Customer Experience Management (CXM), Information Management, Social Business
 
 
 

4 Emerging Trends in Enterprise Content Management #nxw11

Nuxeoworld.jpg The second day of Nuxeworld began with a keynote presentation from Laurence Hart of Washington Consulting, who tackled the enterprise content management trends and how we are going to handle a level of content that will be the equivalent of around 35 billion Libraries of Congress by 2020.

Managing Content

While the keynote was entitled ECM Market Trends, he dispensed with the enterprise element of the title suggesting that the real problem over the next few years is not so much enterprise content management systems and how they develop, but rather how companies are actually going to strategize and manage content.

Enterprise, he says, is:

… a strategy for the coordinated management of all content throughout an organization, allowing for people and systems to find and use content from within any business context.”

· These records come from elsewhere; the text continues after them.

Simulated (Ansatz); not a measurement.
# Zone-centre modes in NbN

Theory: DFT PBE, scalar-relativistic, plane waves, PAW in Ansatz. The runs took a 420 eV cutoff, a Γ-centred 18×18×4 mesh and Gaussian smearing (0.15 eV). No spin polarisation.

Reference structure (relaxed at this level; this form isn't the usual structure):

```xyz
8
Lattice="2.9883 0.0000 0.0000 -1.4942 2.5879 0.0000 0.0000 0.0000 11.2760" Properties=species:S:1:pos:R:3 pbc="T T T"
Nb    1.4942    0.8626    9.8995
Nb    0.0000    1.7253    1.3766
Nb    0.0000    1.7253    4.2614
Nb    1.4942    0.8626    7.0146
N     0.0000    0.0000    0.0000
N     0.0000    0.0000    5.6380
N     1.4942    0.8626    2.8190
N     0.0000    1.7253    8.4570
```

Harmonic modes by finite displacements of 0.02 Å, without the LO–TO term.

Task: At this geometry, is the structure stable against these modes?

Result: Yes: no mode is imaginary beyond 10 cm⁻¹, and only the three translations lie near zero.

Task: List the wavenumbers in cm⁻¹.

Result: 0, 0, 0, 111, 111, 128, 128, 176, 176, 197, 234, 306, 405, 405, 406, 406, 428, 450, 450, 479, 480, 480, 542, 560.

Since the 1990s the ECM technology has been evolving in such a way and with so many different elements it that “… it’s challenging at the best of times to make it work”.

At this stage, the amount of content being used or accessed by enterprises is rising by 50% per year, which means that by 2020 there will be around 35 zetabytes of information floating around, which is where the Library of Congress analogy comes in.

With this comes more users, bigger infrastructure and bigger security issues around securing that content, making it harder and harder to make things work.

In this respect he cites the case of the US Immigration Service and the difficulties in managing the content in just this one service:

  • Every year there is one million new immigrants into the United States.
  • Each immigrant creates enough information for 70MB of information.
  • Each file has to be held for 99 years, and made accessible to all the different departments that need it.

For social security it’s even worse with 16 billion claims every year, with every single request or reference to that claim recorded and logged.

That’s just two examples in the US of many in the public sector. Then add the private sector, and all the other related content and you get a great big mess.

4 Trends in Content Management

The real question is not how enterprise content managing systems should be evolving, but how do you manage the entire content within this context. What has happened, Hart says, is that we spend more and more time every year managing the infrastructure to manage that content.

From that, he says, the ‘Unanswerable Question’ arises:

If all the obstacles to enterprise content management adoption were to go away - user/culture acceptance, networks bandwidth, cost, security, etc - what would you do with enterprise content management?”

In other words, if all the technical problems around ECM suddenly disappeared, how and what kind of content strategy would be left.

And a number of trends are evolving in this respect that, while current in the US at the moment, are also making their way across the Atlantic to Europe.

1. Content Management For All

He says there is a growing awareness among people working in business that content needs to be managed that it won’t just happen itself

2. Content Governance

The distinction between enterprise ownership and personal ownership is changing, where content created in the enterprise belongs to the enterprise as opposed to the person who created it, and that content, as a result needs to be findable and available.

3. Solving the Business Problem

Vendors are slowly moving away from the idea of building a single fix-it-all enterprise content management system to designing systems that will actually deal with business problems.